The former chairman of the Mashpee Wampanoag Tribe, who also used to be the president of the tribe’s gaming authority, pleaded guilty Friday to tax fraud charges in connection with a casino the tribe plans to build in Taunton, authorities said.
Cedric Cromwell, 60, of Attleboro, pleaded guilty to four counts of filing a false tax return, according to a press release from United States Attorney Leah B. Foley and Ted E. Docks, special agent in charge of the Federal Bureau of Investigation, Boston Field Division.
Cromwell didn’t report more than $177,000 in income — most of it related to the planned First Light Resort and Casino in Taunton — on his federal tax returns from 2014-2017, authorities wrote.

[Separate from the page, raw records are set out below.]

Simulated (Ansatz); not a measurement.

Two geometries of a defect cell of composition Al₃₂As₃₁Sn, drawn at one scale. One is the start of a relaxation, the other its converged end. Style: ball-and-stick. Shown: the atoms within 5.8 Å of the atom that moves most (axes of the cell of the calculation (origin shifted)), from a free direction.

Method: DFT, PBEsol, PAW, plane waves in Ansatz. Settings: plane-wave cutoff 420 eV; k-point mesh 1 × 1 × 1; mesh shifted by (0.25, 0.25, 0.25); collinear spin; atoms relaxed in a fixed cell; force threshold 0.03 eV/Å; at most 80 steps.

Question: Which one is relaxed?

A judge will sentence Cromwell Nov. 5 for both this case and for extortion convictions that were reinstated by the First Circuit Court of Appeals last year after a trial court had dismissed them, authorities said.
Initially, Cromwell faced both tax and extortion charges, after a federal grand jury in Boston indicted him in March 2021. He was accused of extorting “an architecture-and-design firm that had a contract to serve as the Gaming Authority’s ‘owner’s representative’ for the casino project,” authorities said.
But the trial court separated the tax counts from the extortion counts and Cromwell went before a jury in 2022 on the extortion charges. A jury convicted Cromwell of four extortion-related charges in May 2022; however, the trial court dismissed the convictions, authorities said.
After an appeals court reinstated that conviction last September, Cromwell appealed again, this time to the U.S. Supreme Court. However, the nation’s highest court declined to hear the case and he’ll be sentenced for those charges in November, authorities said.
Cromwell faces the potential for up to three years in prison on the false tax return charges, with one year of supervised release and a fine of $100,000, authorities said.
He faces up to 20 years in prison for each of the four extortion charges, with three years of supervised release and a fine of $250,000, authorities said.
Assistant U.S. attorneys Christine Wichers and Jared C. Dolan of the Criminal Division prosecuted the case.